It is little wonder then, that the fourth Earl of Sandwhich met Wilkes later on, said Earl exclaimed, “Sir, I do not know whether you will die on the gallows or of the pox!”

To which Wilkes replied, “That, sir, depends on whether I first embrace your Lordship’s principles or your Lordship’s mistresses.”

Monday, June 15, 2009

Beau Brummel: This Charming Man

Beau Brummel was almost The Celebrity of the early Regency period, even though, to the Amateur Historian's mind, his claim to fame was really only getting dressed in the morning. Granted, as Queen of Fashion or any biography will tell you, clothing was of significant symbolic importance during said time-period. Wear knee-breeches (culottes, in French) and you would be considered a part of the repressive Ancien Regime, and pretty much an open target to the sans-culottes who disapprove of your fashion choices. Wear a gaulle, and alternately be accused of immorality or be a paragon of Roussean simplicity. Wear a fox-tail in your hat to show your Whiggish leanings and support for Charles James Fox! I suppose Brummel was sort of the first hipster, making ironic detachment and cool, and a look of careless (but cultivated) elegance the way to go.
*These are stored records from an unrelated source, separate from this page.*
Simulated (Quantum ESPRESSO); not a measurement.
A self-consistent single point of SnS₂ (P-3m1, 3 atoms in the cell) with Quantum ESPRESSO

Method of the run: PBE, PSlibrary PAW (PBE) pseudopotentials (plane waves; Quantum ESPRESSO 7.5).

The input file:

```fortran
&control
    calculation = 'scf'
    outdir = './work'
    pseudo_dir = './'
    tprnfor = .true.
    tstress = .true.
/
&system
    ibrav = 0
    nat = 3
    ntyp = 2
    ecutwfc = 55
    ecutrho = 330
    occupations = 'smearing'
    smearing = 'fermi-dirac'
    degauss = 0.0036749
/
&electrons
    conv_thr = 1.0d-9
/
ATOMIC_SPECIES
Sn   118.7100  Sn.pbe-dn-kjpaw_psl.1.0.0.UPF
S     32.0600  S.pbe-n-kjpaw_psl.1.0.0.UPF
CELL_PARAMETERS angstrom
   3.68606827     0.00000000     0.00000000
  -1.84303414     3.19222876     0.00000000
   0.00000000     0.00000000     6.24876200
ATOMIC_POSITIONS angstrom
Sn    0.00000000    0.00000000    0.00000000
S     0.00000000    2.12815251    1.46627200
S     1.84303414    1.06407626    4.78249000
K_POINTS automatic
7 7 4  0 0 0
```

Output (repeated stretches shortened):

The film stars the amazing-in-period-costume James Purefoy, who seems to be contractually obligated by the BBC to end his roles in a dazed, drunken stupor while depressed, abandoned and crying. (Marc Antony, why did it have to end the way it did?). The man is gorgeous in a cravat and plays Beau Brummel with an understated charm and quiet friendliness. He is the epitome of a dandy. Hugh Bonneville plays a sadly realistic Prince Regent, and Matthew Rhys plays a very pretty Lord Byron. I have absolutely no complaints with the costumes, which were drool-worthy, or the sets, which were equally fantastic. I do, however, have some quibbles with the plot.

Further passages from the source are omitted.